Chronology in Horology: Being First Makes the Difference

Thursday, October 17, 2024

Its about time; and its about chronology -- horologys most important and controversely discussed topics:

  • Who invented the 1st Automatic Chronograph?
  • Who invented the 1st "Submariner" / Water-Resistant Watch?
  • Who invented the 1st Electric-Watch?
  • Who invented the 1st Quartz-Watch?
  • What is the difference between Beta21 & Beta22?
  • What is the difference between a stone-dial from the 60s vs one made in the 80s?
  • What is the difference between a tourbillon in a 19th century pocketwatch vs a machine-made modern?
  • What is the difference between a (faceted) sapphire-crystal made in the 60s vs a modern one?

We will not answer these questions about the order here. But why is this chronology so important for collectors and enthusiasts? Indeed, it is the difference between innovator / inventor of a horological milestone vs an irrelevant follower / copy-cat. Of course only the first is relevant and even more, these first presentations are usually the rarer one because their examples were much more expensive: stone-dials by Piaget were and expensive and exclusive thing in the 60s and first half of the 70s but rather cheap and quite common in the 80s when even medium-tier brands put stone-dials on their mass-products or like today when absolutely every new watch is coming with a delicate stone-dial -- it is literally cheaper to make a stone-dial than a sophisticated dial from metal.
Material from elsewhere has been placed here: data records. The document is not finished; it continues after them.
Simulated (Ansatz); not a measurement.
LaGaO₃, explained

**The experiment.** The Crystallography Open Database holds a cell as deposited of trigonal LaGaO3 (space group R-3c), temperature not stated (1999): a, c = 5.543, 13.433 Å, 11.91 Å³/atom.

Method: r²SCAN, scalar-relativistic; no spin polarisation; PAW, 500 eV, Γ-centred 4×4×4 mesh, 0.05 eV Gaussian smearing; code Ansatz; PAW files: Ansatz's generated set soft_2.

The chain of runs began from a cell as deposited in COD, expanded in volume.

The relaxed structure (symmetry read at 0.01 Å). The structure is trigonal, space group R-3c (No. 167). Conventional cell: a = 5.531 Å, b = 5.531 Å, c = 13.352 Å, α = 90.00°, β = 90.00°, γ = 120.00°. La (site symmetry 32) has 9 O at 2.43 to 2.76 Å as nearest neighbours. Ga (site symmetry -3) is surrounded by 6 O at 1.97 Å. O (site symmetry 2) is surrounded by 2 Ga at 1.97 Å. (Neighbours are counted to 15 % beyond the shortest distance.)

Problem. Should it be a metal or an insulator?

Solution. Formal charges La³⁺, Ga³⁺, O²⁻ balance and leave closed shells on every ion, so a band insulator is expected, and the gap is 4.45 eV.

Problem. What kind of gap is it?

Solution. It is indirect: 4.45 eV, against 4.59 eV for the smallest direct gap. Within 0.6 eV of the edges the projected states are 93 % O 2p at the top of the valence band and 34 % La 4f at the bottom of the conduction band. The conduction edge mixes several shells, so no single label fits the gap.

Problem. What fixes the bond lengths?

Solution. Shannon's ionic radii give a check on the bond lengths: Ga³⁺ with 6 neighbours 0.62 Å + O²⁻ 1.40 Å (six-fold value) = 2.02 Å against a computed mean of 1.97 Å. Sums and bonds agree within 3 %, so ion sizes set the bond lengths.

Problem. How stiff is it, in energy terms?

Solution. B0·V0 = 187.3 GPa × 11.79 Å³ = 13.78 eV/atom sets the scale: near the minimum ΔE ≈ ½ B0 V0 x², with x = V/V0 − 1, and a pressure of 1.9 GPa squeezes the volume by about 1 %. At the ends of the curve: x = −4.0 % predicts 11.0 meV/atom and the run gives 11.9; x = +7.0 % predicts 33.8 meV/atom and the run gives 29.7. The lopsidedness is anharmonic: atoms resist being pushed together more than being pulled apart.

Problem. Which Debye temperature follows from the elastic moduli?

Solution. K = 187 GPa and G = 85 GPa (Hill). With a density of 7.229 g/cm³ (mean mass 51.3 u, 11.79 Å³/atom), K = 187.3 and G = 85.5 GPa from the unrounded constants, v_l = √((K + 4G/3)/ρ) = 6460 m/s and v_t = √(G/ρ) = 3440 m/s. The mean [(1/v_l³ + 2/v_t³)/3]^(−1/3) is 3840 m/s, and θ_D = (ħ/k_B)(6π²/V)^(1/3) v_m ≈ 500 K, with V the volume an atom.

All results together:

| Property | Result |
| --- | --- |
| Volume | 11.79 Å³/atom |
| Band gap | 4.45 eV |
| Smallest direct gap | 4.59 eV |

The same holds true for the 1960 presented faceted sapphire-crystal by Omega used in their exclusive Damier-series -- a big and expensive thing back then but not that exclusive anymore in the 80s when Genta made extensive use of this feature to easily make some rather lame designs more characteristic / interesting.

The irrelevance of the 2nd / the follower is widely known and so many try to change that chronology -- with some tricks or seriously bad intentions. Lets see what we can add to this topic in later blog-posts.

  • Photo Sources: @misterenthusiast, Mido, Seiko and own website;

Ad 2024-11-01: Overall it is a question WHEN a watch was made. A solar-powered electric-winding of a manual pocketwatch-movement appears avant-garde in the 1950s and even in the 1960s. But it becomes a lame and somehow quirky anachronism in the 1970s, immediately. And this is true for the Patek Beta21: The ref3587 was a statement piece and on the edge of technology when it appeared in April 1970 and until the last of the 400pcs were sold in 1972. But the then presented successor ref3597 was nothing but a quirky anachronism in its last sale-days in the late 1970s. It's about time.